Sage is mathematical software, very much in the same vein as MATLAB, MAGMA, Maple, and Mathematica. Unlike these systems, every component of Sage is GPL-compatible. The interpretative language of Sage is Python, a mainstream programming language. Use Sage for studying a huge range of mathematics, including algebra, calculus, elementary to very advanced number theory, cryptography, numerical computation, commutative algebra, group theory, combinatorics, graph theory, and exact linear algebra.
Explanation of what Sage does by the original author William Stein
(Long – roughly 50 minutes)
Original Developer http://wstein.org/ and his history of Sage mathematical software development. Wiki listing http://wiki.sagemath.org/ with a list of participating commiters. Discussion lists for developers: Mostly done through Google Groups with associated RSS feeds. Mercurial Repository (start date Sat Feb 11 01:13:08 2006) Gonzalo Tornaria seems to have loaded the project in at this point. Current List of source code in TRAC with listing of commiters for the most recent release of Sage (4.7).
William Stein(wstein) Still very involved based on freqenecy of commits
Michael Abshoff(mabs)Ohloh has him ranked second only to William Stein with commits and time on project. He’s now left the project according to the Trac log.

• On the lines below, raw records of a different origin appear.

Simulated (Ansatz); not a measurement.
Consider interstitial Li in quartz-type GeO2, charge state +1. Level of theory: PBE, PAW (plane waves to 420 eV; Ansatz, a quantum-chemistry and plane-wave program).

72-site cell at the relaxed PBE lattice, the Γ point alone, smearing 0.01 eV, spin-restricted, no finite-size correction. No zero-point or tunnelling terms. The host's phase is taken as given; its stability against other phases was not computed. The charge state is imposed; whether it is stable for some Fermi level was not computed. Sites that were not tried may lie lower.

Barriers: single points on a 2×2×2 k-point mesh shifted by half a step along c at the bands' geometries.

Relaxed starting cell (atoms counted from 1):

Jeroen Demeyer(jdemeyer) commits a lot
J.H.Palmieri(palmieri) has done number of tutorials and documentation he’s on the IRC channel
Minh Van Nguyen(nguyenminh2) has done some tutorials,documentation and work Categories module. He also appears to be the sysadmin on the Wiki
Mike Hansen(mhansen) Is on the IRC channel irc.freenode.net#sagemath and is a big contributor
Robert Bradshaw(robertwb) has done some very recent commits
Changelog for the most recent release (4.7) of Sage. Moderators of irc.freenode.net#sagemath Keshav Kini (who maintains the Ohloh info) & schilly@boxen.math.washington.edu. Big milestone release of version 4.7 with tickets listed here based on modules: Click Here. And the Ohloh listing of top contributors to the project. There’s an active developer and end user community. Workshops are tracked here. Sage Days workshops tend to be hackfests for interested parties. But more importantly Developers can read up on this page, how to get started and what the process is as a Sage developer.
Further questions that need to be considered. Look at the git repository and the developer blogs ask the following questions:
Who approves patches? How many people? (There’s a large number of people responsible for reviewing patches, if I had to guess it could be 12 in total based on the most recent changelog)
Who has commit access? & how many?
Who is involved in the history of the project? (That’s pretty easy to figure out from the Ohloh and Trac websites for Sage)
Who are the principal contributors, and have they changed over time?
Who are the maintainers?
Who is on the front end (user interface) and back end (processing or server side)?
What have been some of the major bugs/problems/issues that have arisen during development? Who is responsible for quality control and bug repair?
How is the project’s participation trending and why? (Seems to have stabilized with a big peak of 41 contribs about 2 years ago, look at Ohloh graph of commits, peak activity was 2009 and 2010 based on Ohloh graph).
Note the period over which the Gource visualization occurs is since 2009, earliest entry in the Mercurial repository I could find was 2005. Sage was already a going concern prior to the Mercurial repository being put on the web. So the simulation doesn’t show the full history of development.